JJ, I've found something of yours to disagree with! -Clemsy
Well...then obviously one of us has to adjust their thinking!!! :wink:
Actually, I find this kind of thing profoundly rare. Until Christianity and Islam came along, gods were absorbed far more than cast off. In fact, the reason Romans persecuted the Christians was because they came along with a 'new' god and 'new' religion which made absolutely no sense to them. As long as Christianity was Jewish cult, they didn't care. If the biblical traditions were syncretic rather than ethnic, history would tell us a profoundly different story.

Otherwise, the gods existed 'time out of mind.' -Clemsy
Hmmmm, I suppose I was getting at the leaving behind of gods like Zeus, Hera, Thor and the like, but when I think about what you wrote, I cannot disagree. It does seem to be more often the case that gods are recycled and reupholstered to fit the new cultural environment. I should have been a bit more clear in my point and thought it through before posting. Of coarse, that would fly in the face of all my previous posts! 8)

As I look around today this is illustrated in epic proportions. I do not know what the current count of Christian offspring religions are, but I remember hearing something along the lines of 400 sects a few years ago. Islam seems to have less deviation, but the differences are so focused on that each sect seems to choose the destruction of the other as the best answer for the inconsistency.

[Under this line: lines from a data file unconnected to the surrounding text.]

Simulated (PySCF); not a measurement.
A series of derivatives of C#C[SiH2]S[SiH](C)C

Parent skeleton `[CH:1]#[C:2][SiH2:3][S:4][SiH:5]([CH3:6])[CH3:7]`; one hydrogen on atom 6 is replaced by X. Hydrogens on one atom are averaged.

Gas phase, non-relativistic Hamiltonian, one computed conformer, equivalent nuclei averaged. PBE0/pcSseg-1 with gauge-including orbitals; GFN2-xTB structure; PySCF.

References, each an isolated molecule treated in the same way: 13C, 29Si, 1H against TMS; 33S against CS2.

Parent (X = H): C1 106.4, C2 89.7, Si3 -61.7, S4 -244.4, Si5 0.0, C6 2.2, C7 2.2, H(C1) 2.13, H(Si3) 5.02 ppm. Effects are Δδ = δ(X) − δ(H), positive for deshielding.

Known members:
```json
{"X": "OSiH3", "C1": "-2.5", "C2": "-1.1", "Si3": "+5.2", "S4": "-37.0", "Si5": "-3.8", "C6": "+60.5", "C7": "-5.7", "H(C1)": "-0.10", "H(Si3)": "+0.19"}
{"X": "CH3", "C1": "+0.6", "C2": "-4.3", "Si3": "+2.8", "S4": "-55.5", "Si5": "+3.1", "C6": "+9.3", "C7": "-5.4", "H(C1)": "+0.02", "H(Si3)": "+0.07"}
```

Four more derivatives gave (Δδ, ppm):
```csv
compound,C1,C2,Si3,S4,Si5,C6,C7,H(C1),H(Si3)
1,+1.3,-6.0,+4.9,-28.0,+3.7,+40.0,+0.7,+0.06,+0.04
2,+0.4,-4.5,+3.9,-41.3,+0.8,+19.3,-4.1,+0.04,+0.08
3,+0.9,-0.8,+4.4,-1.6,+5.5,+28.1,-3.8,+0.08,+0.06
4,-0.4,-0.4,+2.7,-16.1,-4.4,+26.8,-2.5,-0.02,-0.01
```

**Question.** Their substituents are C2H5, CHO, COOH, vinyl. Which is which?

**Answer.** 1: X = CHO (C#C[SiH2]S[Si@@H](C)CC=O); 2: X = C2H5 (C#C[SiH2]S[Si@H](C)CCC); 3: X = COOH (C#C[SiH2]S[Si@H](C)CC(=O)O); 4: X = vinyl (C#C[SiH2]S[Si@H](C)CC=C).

Finally, I tend to agree with what you said about educators in response to Neo's statement, however, having lived in Tennessee, I can tell you that there are plenty of educators who believe that the earth is 6,000 years old and have no problem saying so in or outside of the classroom. After all, these folks take the whole enchilada when it comes to the Bible...none of that wishy-washy picking out the "god is love" crap for them! My experiences with such people has been "you take it all as the word of god or you are going straight to hell....no exceptions". Of coarse, if they actually knew what the book said instead of repeating verses they have been taught, they might feel differently. I wonder how a "southern man" (using Neil Young's image) would feel about the theory that the ten commandments were written for and applied only to Jews?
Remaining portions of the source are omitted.